Monday, March 31, 2008

nothin' funny 'bout it

when i was in oregon visiting family, i began to realize even more fully that i am becoming a real live adult. part of this realization was that this town that i have visited for 10 or 12 years looks different. not that the things i saw weren't there, just that my eyes were blind to them.

things like the large, yellow sign with large, black lettering right next to the highway which reads "adult shop" ug.

things like the bums, everywhere. desperate need. lifestyle. maybe a bit of both?

things like the houses which weren't built on the hill, or near the 'like, totally cool' shopping areas.

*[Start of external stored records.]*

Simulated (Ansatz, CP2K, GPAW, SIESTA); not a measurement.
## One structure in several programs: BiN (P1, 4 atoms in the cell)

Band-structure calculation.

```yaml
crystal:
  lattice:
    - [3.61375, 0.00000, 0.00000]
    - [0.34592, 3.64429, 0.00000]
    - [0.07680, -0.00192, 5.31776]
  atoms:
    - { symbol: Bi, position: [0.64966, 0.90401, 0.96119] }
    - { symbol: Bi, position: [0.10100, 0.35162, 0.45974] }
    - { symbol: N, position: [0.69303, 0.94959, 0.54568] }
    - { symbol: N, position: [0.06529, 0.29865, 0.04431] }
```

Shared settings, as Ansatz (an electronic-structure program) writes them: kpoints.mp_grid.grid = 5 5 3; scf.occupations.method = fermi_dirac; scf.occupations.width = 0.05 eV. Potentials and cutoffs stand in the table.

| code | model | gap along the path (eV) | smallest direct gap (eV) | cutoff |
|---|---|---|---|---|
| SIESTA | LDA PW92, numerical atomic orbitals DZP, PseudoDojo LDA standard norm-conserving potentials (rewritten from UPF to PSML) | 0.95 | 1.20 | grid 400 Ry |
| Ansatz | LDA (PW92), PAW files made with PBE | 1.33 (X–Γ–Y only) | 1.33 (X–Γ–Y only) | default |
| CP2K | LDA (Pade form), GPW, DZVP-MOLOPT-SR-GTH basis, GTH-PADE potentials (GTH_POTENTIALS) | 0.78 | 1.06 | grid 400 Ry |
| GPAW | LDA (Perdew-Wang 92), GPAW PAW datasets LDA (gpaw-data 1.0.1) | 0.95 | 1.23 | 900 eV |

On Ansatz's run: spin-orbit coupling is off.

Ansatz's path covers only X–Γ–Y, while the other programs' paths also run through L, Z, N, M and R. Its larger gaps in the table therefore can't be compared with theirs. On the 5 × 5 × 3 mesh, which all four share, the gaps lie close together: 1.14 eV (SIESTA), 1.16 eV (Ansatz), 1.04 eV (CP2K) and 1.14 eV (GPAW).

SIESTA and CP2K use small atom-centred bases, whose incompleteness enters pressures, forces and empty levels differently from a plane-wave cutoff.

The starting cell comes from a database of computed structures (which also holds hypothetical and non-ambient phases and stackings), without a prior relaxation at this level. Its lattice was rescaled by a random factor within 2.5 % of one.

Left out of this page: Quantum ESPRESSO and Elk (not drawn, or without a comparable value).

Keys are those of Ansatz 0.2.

with age and knowledge comes responsibility.

as a broken human leaning on the only thing out there that makes any sense...how can i look at that stuff and not help as i am helped? but i do. i sit at my little computer and write my little blogs about the amusing things of late. hrmmm.

on a completely and utterly unrelated note, i'm a workaholic. seriously. my dad was an alcoholic. apparently, i chose work as my part of the 'continuing the 'aholic' lifestyle'. i just took another long term sub. 5th grade. wretched class. lots of work. lots of plans. maybe i'm not a workaholic, maybe i'm just avoiding my impending fate of teaching. but i don't want to be a teacher. i want to own an espresso shop. too much thinking right before bed causes strange dreams. here they come i spose. and off i go.

Wednesday, March 26, 2008

who says good things don't come from canada?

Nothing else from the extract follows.